Nothing about Morsi’s year-long presidency can be characterized as friendly to Egypt’s religious minorities,  not only Copts. In addition to the Khesous bloodshed and subsequent cathedral siege, Muslim-Christian sectarian violence broke out in Dahshur and Zagazig in the summer of 2012; the Dahshur incident prompted around 100 Christian families to vacate their homes. Alber Saber, an atheist and activist, was arrested in September and charted with insulting God, Muhammad, Jesus, Mary, and Gabriel. The influence of Sunni Islam in government and society was strengthened by a constitution written largely by members of Morsi’s Freedom and Justice Party (FJP), the political arm of the Muslim Brotherhood. Government and party responses to protests in December 2012 over the proposed constitution took on a sectarian character. In June 2013, a conference organized by the FJP to support the Syrian uprising included speakers who made several disparaging remarks about Shia, and days later, a mob attacked a Shiite gathering in Giza, killing four. The blatantly sectarian nature of the Morsi era, however, obscured an ugly truth: the Egyptian security services and courts, across several political periods, have systematically failed to support religious freedom, to protect different religious minorities, and to pursue and prosecute those who have attacked them.

Copts are the only religious group aside from Sunni Muslims who have a formal, institutionalized representation integrated within the government. However, this representation has not effectively functioned in a way that has helped or promoted the equal rights of Christian Egyptians. Successive Egyptian governments—the Brotherhood excepted—have generally had an understanding with the Coptic hierarchy: the church refrains from criticizing the government in exchange for having a seat, however small, at the political table. That deal, while perhaps preventing the worst forms of sectarian violence (and certainly any sort of systematic state persecution), never actually led to the consistent protection of Christians’ rights by the state. If anything, it instead led the state to treat Christians as a problem to be managed (and occasionally exploited for the state’s own ends).

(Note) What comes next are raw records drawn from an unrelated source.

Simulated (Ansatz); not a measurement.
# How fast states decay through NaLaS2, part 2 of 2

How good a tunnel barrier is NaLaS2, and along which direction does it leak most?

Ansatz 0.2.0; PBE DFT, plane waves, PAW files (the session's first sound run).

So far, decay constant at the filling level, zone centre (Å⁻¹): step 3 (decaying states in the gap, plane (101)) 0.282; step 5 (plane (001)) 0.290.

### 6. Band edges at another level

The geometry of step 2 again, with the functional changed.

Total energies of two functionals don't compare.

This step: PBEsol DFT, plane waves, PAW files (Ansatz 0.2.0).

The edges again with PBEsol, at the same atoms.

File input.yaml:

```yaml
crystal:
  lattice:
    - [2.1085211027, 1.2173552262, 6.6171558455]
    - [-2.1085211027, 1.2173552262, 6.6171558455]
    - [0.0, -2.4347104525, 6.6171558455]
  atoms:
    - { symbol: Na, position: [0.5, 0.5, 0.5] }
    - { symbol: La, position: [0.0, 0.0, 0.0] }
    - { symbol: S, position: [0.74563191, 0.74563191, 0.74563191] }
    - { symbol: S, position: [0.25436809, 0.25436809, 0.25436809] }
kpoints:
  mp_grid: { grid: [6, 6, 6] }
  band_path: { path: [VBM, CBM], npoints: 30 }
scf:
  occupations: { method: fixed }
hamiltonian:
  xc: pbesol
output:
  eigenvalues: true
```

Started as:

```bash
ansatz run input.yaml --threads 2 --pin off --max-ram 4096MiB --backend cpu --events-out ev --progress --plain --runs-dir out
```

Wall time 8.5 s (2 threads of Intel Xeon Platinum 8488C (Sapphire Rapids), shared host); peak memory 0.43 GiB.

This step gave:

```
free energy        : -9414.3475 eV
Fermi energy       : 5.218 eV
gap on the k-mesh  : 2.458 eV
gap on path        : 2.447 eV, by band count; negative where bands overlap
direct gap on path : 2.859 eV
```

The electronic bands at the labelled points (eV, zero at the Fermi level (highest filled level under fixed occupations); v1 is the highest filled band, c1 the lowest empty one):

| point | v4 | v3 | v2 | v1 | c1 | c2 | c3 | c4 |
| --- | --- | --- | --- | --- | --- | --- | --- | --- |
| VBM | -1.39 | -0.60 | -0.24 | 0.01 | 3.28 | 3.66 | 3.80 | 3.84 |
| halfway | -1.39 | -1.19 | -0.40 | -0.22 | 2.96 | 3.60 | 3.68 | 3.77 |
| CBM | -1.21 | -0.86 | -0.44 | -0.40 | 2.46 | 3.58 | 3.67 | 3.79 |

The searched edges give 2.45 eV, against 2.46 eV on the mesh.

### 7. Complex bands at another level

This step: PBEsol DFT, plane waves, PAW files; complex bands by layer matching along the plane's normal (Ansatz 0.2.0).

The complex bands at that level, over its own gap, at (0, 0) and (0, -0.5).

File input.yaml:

[intense_blockquote color=”#7b1414″ font_color=”#ffffff” font-size:”24px” rightalign=”1″ border_color=”#7b1414″ width=”220px”]Nothing about Morsi’s year-long presidency can be characterized as friendly to Egypt’s religious minorities,  not only Copts[/intense_blockquote] Sectarian violence in Upper Egypt proliferated in the last several years of Hosni Mubarak’s presidency, and the security apparatus maintained what can generously be described as a mixed record when it came to securing convictions. A particularly devastating attack took place in Nag Hammadi in 2010; gunmen opened fire on a church as Christmas Eve services concluded, killing six Copts and one Muslim working as a guard at the church. Though three men were arrested for the killings, just one defendant was found guilty, leading the local bishop to claim, “The court imposed one death sentence because one Muslim was killed, and the Egyptian judiciary wasted the blood of the six murdered Copts, who are of no value to the society.” The Mubarak government frequently organized reconciliation meetings in an attempt to “solve” the various instances of violence without investing state resources in identifying the perpetrators. The Mubarak government’s handling of Coptic relations reached its nadir with the attack on the Church of Ss. Mark and Peter in Alexandria. A bomb went off as worshippers left a New Year’s Eve service, killing approximately two dozen people and wounding scores more. The government blamed foreign terrorists, but no one was ever brought to justice; the Coptic community widely believes that the bombing was part of a conspiracy involving then-Interior Minister Habib al-Adly.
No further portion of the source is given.